This girl is confusing me.

Hey guys,

anybody from TFP 3.0 might remember that I had a big long thread about a girl that seemed to like me a lot, but claimed that she wasn't attracted to me.

Well the resolution of that was, I decided she was full of shit, and told her that we were dating or there was no relationship at all.

Then I had to fix her car, and when I was over there we decided we missed each other enough that we should try to be friends. I told her I wouldn't try and make her be my girlfriend, as long as she didn't use me as an emotional security blanket, and make me do all the boyfriend stuff while she fucked around with other people.
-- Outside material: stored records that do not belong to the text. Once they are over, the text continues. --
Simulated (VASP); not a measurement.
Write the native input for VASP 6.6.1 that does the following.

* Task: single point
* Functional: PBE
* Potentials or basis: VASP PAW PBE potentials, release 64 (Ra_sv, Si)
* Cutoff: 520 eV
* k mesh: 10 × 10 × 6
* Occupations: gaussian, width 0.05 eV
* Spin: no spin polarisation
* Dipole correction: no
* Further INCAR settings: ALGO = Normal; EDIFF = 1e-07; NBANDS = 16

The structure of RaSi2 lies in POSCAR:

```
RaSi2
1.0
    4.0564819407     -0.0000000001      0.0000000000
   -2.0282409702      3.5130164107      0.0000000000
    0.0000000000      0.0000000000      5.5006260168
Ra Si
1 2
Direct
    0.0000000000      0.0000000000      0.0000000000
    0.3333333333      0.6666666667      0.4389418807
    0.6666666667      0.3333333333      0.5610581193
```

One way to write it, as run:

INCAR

So we went out that night, with the agreement in mind, also acknowledging that drinking around each other causes problems. Well we did drink. I tried to keep things under control, she didn't seem to care. We had a very intimate night, talked for a long time at the bar. I comforted her and she told me that she missed me, and really liked me, and that we had something that was really fun. I told her I wanted to keep things there, that that feeling was good enough. Then we talked about this other guy that lives at home, I told her I wasn't jealous of him, but that I didn't want to be with someone who would rather be with someone else, and use that against me. She told me that she liked me as much as she liked that guy. I was about to leave, I didn't believe her, but I stayed because she made a convincing argument. We ended up getting a bottle of wine, and riding bikes to the park. We ended up holding hands and later cuddling on a blanket looking at the stars. That was an extreme violation of the rules, but I couldn't help myself, I'm really into her, and it was her idea, so she was breaking her own rule.

I wrote her a few days later and she's told me that she had fun, but felt really hurt because I dropped her, and didn't want to go through that again. She said that she didn't want to see me on a daily or even weekly basis, she told me the idea that I have feelings for her more than friendship made her uncomfortable.

Well I wrote back and told her that she needs to be consistent with me, and that I'm upset that she won't explore a relationship with me.

I really think this girl has major problems with someone who wants to be with her, just for the sake of her. I think most of the guys she's been with probably try to fuck her and then dump her. In fact, I'm very sure of it. To make matters worse, she's always very angry at her father that did the same thing to her mother.

So I'm left feeling hurt and pissed off again. If she doesn't want to be with me, she should have played by the rules we set up. Whenever I break them, I get chastised, but whenever she does, we don't say anything.

I'm thinking about dropping her again like a bad habit. I'm going to tell her that if she's going to be around me, she had better be comfortable with the fact that I want a relationship. But if I drop her, I'm the bad guy again.

And If I stay with her, and play by her rules, I'm the fool, and I'm going to be hurt and rejected.

What would you guys do?

I've never wanted a relationship more in my whole life, than I have from her, but it's making me go from extreme happiness to extreme depression with every breathe. I think it might have even gotten to the point where I'm beginning to question my own mental health. Please help me.

Also please no Ladder Theory comments, I understand it, and don't believe in it. I don't find it to be particularly helpful to my situation.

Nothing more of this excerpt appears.